Conservative Voters Back Tory Brexit Rebels, New Poll Reveals

Anna Soubry

Nearly half of Tory voters would support a second referendum on the UK’s final Brexit deal, according to a new poll.

Survation interviewed 1,507 voters who supported the Conservatives at either the 2015 or 2017 general election and found 47% said they would also support their MP if they proposed remaining part of a customs union with the EU after March 2019.

Six out of ten said they believed it was right for politicians to “put country before party” on Brexit – suggesting a high level of support for Tory rebels Ken Clarke and Anna Soubry, who will table an amendment to the trade bill which would keep the UK in a form of customs union – against the government’s position. 

Those taking party in the study, carried out on behalf of pro-Europe group Citizens For Britain, were defined by the pollsters as either “joiners” – voting Conservative in 2017 only; “loyalists”, supporting Theresa May’s party in both elections; or “defectors” – voting Conservative in 2015 but not 2017.

More than 60% of respondents in London – and 46% nationwide – said they wanted to see the final Brexit deal put to a second public vote, putting them more in line with the views of more traditionally “left” parties.

Citizens For Britain chair Simon Allison said: “This poll shows that backbench Conservative MPs are right to stand up against the hard Brexiteers. 

“Conservative voters do not support the UK crashing out of the EU, they want a final say on the Brexit deal and they want our MPs to put country before party when they vote.   

Ken Clarke

“Ramming a Brexit deal through the Commons without either a free vote by MPs or a new popular vote wouldn’t just be unwise, it has the potential to be an election loser for the Conservative Party. 

“Ministers should note that even Conservative voters aren’t behind their current course, transition deal or not.”

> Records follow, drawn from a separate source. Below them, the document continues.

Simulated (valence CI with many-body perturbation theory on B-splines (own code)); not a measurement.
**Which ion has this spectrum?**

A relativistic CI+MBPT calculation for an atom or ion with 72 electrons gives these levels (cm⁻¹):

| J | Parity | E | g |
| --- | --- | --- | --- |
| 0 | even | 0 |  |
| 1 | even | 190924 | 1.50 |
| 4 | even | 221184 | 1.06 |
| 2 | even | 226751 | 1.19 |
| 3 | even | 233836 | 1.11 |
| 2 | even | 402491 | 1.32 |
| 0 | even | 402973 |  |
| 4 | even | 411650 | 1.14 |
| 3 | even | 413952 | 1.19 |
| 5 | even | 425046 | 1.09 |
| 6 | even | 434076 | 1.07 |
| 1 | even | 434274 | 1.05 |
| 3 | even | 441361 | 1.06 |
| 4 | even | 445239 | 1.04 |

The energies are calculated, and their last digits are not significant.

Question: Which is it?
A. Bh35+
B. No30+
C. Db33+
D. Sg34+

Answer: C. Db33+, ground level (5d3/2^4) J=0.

Soubry warned this week that her party is at risk losing “a generation” of voters and being consigned to the “wilderness”.

The former minister said her party was now in a “terrible mess” and had allowed Jeremy Corbyn’s Labour Party to be seen as the party of business, as the Tories brace themselves for heavy defeats at the local elections in May.

“We are actually finding that John McDonnell is more accurately reflecting the views of British business, McDonnell, more accurately reflecting their views, their demands of Brexit, than us as Tories – the party that always that stood up for business. It is indeed absolutely shameful,” she told a Tory Reform Group meeting.

She added: “If we are not firmly in that centre-ground, and being brave and radical, then we are going to lose a generation which is what happened when I was your age and we spent 13 years in the wilderness with a Labour government.”